See how this would cause the program to alert about the error? A higher level layer could then inform the user about this condition, and terminate the program gracefully. This bug can then be submitted to the developer and it can be corrected. This is in contrast to the belief where this is a recoverable situation. In this case, it is not. If that object is nil, then although your program will seem to keep on running fine, it will have an inconsistent state. If you scream at all inconsistent (should never happen) situations, then you will be able to see much faster when a bug is present, and also have a good idea of where it affects the system. Note that I do not mean normal exceptional conditions, like when parsing a file for example, and you expect each record to be on the following line, but encountered one empty line. This would most probably not indicate a failure and merely adds a bit of adaptability to your code if you then merely skip all blank lines and therefore silently suppressing the normal error condition.

Another common mistake novice (and sometimes experienced) developers makes is illustrated in the following piece of code:

unsigned long faculty(int n)
{
  if (n <= 1)
    return 1;
  else
    return n * faculty(n-1);
}

...
unsigned long n_fact;
int y;

y = g(x);

n_fact = faculty(y);

In this piece of code, we have a function that calculates the faculty of n, i.e. n!. We also have some code that assigns a value for y based on the function g(x), which can do anything as long as it returns an integer. As you can see, this code will work correctly for valid values of n, where valid is defined as n = integer, n >= 0. So we need to add some parameter validation checking. Lets change the main code to:

...

unsigned long n_fact;
int y;

y = g(x);

if (y >= 0)
  n_fact = faculty(y);
else
  throw exception("The faculty of a negative number cannot be taken");

This code should now work perfectly and negative values of y will not break the code. But there is a huge problem with this method, and this problem is the root cause for many unstable and buggy systems. The assumption made here is that you are the only user of the function faculty() and that you know how it works inside. Therefore you know which values you may and may not pass to that function. But as it normally happens, those small functions we write become very useful, and get reused very frequently. Also, later it is not only you (the author) who uses it, but lots of other people as well. The problem is that they should not and do not have to know the details of how the faculty() function works - the only thing they need to know is that it will calculate n! and what happens on wrong input.

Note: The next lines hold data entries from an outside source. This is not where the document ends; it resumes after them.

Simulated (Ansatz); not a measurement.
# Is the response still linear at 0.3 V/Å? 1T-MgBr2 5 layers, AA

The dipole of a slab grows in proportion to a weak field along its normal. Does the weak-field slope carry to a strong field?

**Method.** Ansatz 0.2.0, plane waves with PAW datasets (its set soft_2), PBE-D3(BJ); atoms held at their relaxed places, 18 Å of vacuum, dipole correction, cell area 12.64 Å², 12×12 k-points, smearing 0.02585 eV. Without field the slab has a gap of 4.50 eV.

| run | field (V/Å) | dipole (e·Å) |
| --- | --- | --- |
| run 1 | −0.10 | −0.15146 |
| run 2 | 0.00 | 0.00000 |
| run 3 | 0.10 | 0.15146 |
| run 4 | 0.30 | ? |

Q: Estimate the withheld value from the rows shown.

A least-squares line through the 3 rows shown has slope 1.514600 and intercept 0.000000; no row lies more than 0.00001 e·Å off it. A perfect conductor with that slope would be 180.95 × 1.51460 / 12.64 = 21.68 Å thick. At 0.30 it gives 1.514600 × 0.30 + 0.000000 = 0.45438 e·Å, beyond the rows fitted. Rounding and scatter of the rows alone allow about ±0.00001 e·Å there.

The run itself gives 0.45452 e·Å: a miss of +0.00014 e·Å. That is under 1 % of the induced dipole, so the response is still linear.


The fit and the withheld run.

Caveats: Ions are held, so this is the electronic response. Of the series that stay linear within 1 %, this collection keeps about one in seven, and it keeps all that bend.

Can you see that everywhere this function is to be used, it would be necessary to add a check or two on the validity of the data before passing it to the faculty function? This is wrong. The validation checks should be an integral part of the smallest building blocks of a system - starting with those small functions. If I change the code like this:

unsigned long faculty(int n)
{
  if (n < 0)
    throw emaths("n cannot be negative");
  else if (n <= 1)
    return 1;
  else
    return n * faculty(n-1);
}

...

unsigned long n_fact;
int y;

y = g(x);

try {
  n_fact = faculty(y);
}
catch (emaths& E) {
  // Do something about the error
}

Immediately the burden of doing parameter validation checking is removed from the code which uses the function, and moved into the function itself where it can be tested, debugged and reused. Now all the person needs to know about the function, is that it returns the faculty of n for valid n, and throws an emaths exception on error. The faculty() function is now self contained. Of course a better solution would have been to declare n to be of type unsigned instead...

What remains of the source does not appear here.